Our Invitation 


The leadership challenge for Asians in American workplaces is well-known. A recent Harvard Business Review article calls out some of the structural barriers that limit the advancement of Asian employees and outlines ways organizations could tap into the leadership potential of that demographic. While large-scale shifts are impossible without organizational commitment and effort, individuals do have more power than we often believe to influence our immediate environment and our own paths. 


We are embodiment coaches An Xia and Yan Li, and we help aspiring and rising leaders, Asians in particular, who want to lead with confidence and feel true to themselves.


In our conversations with Asian Americans and immigrants about leadership, one challenge often comes up: the difficulty of speaking up. Speaking up can mean putting oneself in the spotlight for scrutiny, expressing a different opinion that might cause disagreement or conflict, or asking for something that could inconvenience others. These dilemmas are not unique to persons of Asian heritage, but they do reflect some of our group-oriented cultural upbringings that emphasize conformity, harmony, duty, and hierarchy. 


In our work on leadership embodiment, we recognize that the first step to transformation is awareness -- awareness of our habits, beliefs and assumptions, and their sources and impacts. Often the process of reflection and discovery can expand our sense of choice and possibilities. We can then practice and develop new skills to turn those possibilities into reality.


This is why we are inviting you to join us in a 3-day journaling challenge to reflect on the topic of speaking up. 


How it works:
 


This 3-day challenge is
free for everyone to participate. 


For 3 consecutive days after you sign up,
you will receive a writing prompt every day (around 9am Pacific Time) over email, and your task is to jot down your reflections on those questions in any format that suits you, and submit your answer through the google form


After you’ve submitted all three entries you will receive a
completion prize - a reading resource on leadership communication and influence (general and with specific recommendations for Asians). 


About Yan

Dr. Yan Li (San Jose, CA) is a social psychologist, leadership coach and somatic practitioner. She is committed to helping individuals and collectives claim their agency in times of personal, organizational and societal changes.

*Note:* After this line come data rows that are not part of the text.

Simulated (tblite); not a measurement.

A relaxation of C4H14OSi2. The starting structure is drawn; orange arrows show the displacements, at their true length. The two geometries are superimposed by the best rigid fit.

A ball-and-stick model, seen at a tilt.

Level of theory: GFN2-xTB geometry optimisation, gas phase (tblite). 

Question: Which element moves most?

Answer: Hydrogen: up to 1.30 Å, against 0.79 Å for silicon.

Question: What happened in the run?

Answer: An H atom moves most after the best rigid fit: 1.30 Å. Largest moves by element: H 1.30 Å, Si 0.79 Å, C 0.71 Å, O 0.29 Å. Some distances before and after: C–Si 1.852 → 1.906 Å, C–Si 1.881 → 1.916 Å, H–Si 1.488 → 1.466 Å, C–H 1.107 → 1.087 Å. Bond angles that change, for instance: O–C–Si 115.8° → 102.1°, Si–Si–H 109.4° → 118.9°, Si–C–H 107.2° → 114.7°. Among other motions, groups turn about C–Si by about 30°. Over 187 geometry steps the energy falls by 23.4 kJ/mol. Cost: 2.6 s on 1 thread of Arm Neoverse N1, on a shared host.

As an immigrant who grew up in post-cultural revolution China, Yan has always been fascinated with the tension between societal forces and individual freedom - when and where do individuals have the most choices? This pursuit took her on a boomerang journey from academia (trying to address the questions intellectually and at scale) to service (helping people feel free and at choice). Yan uses all her knowledge and skills acquired from previous work including teaching, research, higher ed and non-profit administration, and her experience in her own transformation and adaptations to help clients who care deeply about what they do and whom they are helping but want to worry less and feel more free.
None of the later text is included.